NeurIPS 2020

The Generalization-Stability Tradeoff In Neural Network Pruning


Review 1

Summary and Contributions: The authors present an empirical study on the effect of pruning on the generalization ability of neural networks (NNs) and present novel evidence of how pruning may affect the performance of NNs in a variety of controlled experiments. Specifically, they establish the notion of pruning (in-)stability (i.e. the drop in accuracy immediately after pruning) and show that pruning can positively affect the generalization abilities of NNs by introducing instability in the training. The authors propose a possible explanation for this mechanism which is grounded in the idea that pruning (like noise injections) may cause the network to train in a more robust manner, which in turn affects the flatness of the final solution. Flatness has previously been shown to positively correlate with generalization. Finally, the authors show through a series of experiments that the final parameter count does not matter for the generalization performance, but rather the main driving factor for better generalization is the instability that pruning causes during training. They do so by letting the weights grow back to a non-zero value after zero’ing them out for a certain period during training. Thus, the final parameter count is the same as the initial one.

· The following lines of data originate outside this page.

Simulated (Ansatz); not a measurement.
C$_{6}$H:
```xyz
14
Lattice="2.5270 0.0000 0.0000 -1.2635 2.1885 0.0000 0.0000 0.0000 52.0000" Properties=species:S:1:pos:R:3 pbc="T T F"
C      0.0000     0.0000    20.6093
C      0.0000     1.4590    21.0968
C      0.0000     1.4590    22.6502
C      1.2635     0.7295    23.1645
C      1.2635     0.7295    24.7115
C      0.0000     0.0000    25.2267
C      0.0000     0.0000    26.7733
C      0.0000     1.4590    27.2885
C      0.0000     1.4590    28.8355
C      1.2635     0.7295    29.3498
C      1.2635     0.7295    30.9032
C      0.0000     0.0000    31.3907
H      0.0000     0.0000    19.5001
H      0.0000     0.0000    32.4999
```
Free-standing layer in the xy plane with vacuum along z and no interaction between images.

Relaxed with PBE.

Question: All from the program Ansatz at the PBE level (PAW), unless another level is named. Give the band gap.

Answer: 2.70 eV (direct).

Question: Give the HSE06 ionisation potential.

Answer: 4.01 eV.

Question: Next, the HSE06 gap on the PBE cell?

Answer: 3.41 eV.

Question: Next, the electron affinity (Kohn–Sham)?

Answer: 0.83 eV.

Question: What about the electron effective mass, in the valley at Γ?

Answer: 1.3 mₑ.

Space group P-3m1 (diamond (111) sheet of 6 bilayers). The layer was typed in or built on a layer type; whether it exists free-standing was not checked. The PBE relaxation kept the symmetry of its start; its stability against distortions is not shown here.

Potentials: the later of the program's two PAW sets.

Strengths: The paper proposes a very intriguing and intuitive explanation for the mechanics of pruning and how they affect the generalization abilities of a neural network. The work is both novel and insightful but also integrates well with existing related work by demystifying the apparent discrepancy in the observations that larger networks but also pruning can help the generalization ability of neural networks. The paper is intuitive to follow and the experiments are well designed. I appreciate the authors’ rigor in providing statistical significance tests for the observation, which significantly strengthens the value of their results and interpretations. I also appreciate the experiments on having weights grow back. That really stresses the point they are trying to make. The novelty of the work also may invigorate future research into novel types of regularization techniques for NNs that are based on introducing instability via pruning during training. The work may also prove to be very useful in guiding future research and development of novel pruning methods.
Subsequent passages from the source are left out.